Someone offered to buy my hat.
Someone bought several copies of Um single (duplicates to use as presents).
For the rest of the day I couldn’t walk across
the field without someone shouting “Um!” or, in the case of
Sarah Pimms, my real name.
“Have you got any drum and bass, mate?”
The funny thing about your Norfolk drum and basshead is that they display a friendly reasonableness that is almost disquieting. No sooner had you apologetically informed them that you were unable to oblige them with their fix of the only possible style of music that would make them dance, namely the most ruffneck of d&b, and fully expecting them to spit on your slipmats and cuss out your Mum, than they would put their hand on your shoulder and say something like: (and it’s a good job I’m typing here because my Norfolk accent wavers between Somerset and Sri Lanka) “No worries mate, but if you don’t ask you don’t get, see?”

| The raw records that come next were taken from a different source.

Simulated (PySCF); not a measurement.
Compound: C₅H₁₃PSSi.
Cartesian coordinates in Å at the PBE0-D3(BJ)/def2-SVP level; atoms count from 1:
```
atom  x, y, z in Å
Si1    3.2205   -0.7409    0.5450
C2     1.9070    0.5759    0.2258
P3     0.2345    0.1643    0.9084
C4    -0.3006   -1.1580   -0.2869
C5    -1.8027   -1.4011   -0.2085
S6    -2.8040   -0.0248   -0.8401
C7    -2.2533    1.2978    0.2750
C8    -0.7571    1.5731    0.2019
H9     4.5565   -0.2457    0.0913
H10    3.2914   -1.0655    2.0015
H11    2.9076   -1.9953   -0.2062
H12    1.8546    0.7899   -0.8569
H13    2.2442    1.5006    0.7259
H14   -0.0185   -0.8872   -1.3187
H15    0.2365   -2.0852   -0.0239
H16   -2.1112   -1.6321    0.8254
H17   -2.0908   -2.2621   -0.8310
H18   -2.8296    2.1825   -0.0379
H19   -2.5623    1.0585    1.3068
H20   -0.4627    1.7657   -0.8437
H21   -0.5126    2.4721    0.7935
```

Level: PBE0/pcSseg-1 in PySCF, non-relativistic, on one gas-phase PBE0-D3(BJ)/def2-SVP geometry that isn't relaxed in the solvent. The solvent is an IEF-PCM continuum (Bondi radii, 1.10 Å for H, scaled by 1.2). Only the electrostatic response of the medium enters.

I dunno. I just noticed a lot of strange friendliness going about, and it startled me. The next day at Thetford station a group of teenage ne’er-do-wells who had been up all night on chemical drugs engaged an elderly couple in an interaction that started as a pisstake, but quickly turned into a mutual banter session, and before long the old boy was telling the cheeky imps stories about the difficulties involved in holding onto your tobacco during rationing. He advised the substitution of manure, but only in the portion smoked by your blagging mates. Anyway when I’ve suffered comedowns, historically speaking, I can’t even talk to my friends or even look at myself in the mirror, let alone seek out social intercourse with pensioners. On the same note I also witnessed an exchange between a punter, similarly drug-raddled, at Pete’s Munchies burger van, and Pete himself on the Frogstock site. The young guy was doing that thing where the only part of your brain that is still awake is the bit that is chewing its way through the last of the Ecstasy, and it shows clearly on your face, because your eyes are completely fucked. Despite this (and making no effort to disguise it - in fact he kept remarking in oblique terms how utterly buggered he was) he was able to join in with an extremely amusing mutual pisstake banter session with old Pete, who must have been at least sixty. As he struggled to extract a consumer choice out of Pete’s various breakfast bill of fare (innumerable combinations of animal products in baps) Pete, a man who evidently didn’t mind serving people as long as they didn’t expect him to act like their servant, with a strange mixture of irritation and endless patience, or even a sort of agreeable contempt, suggested that he might enjoy an all day breakfast. “I might do”, replied the young man, “only I’m not sure I’ve got all day.”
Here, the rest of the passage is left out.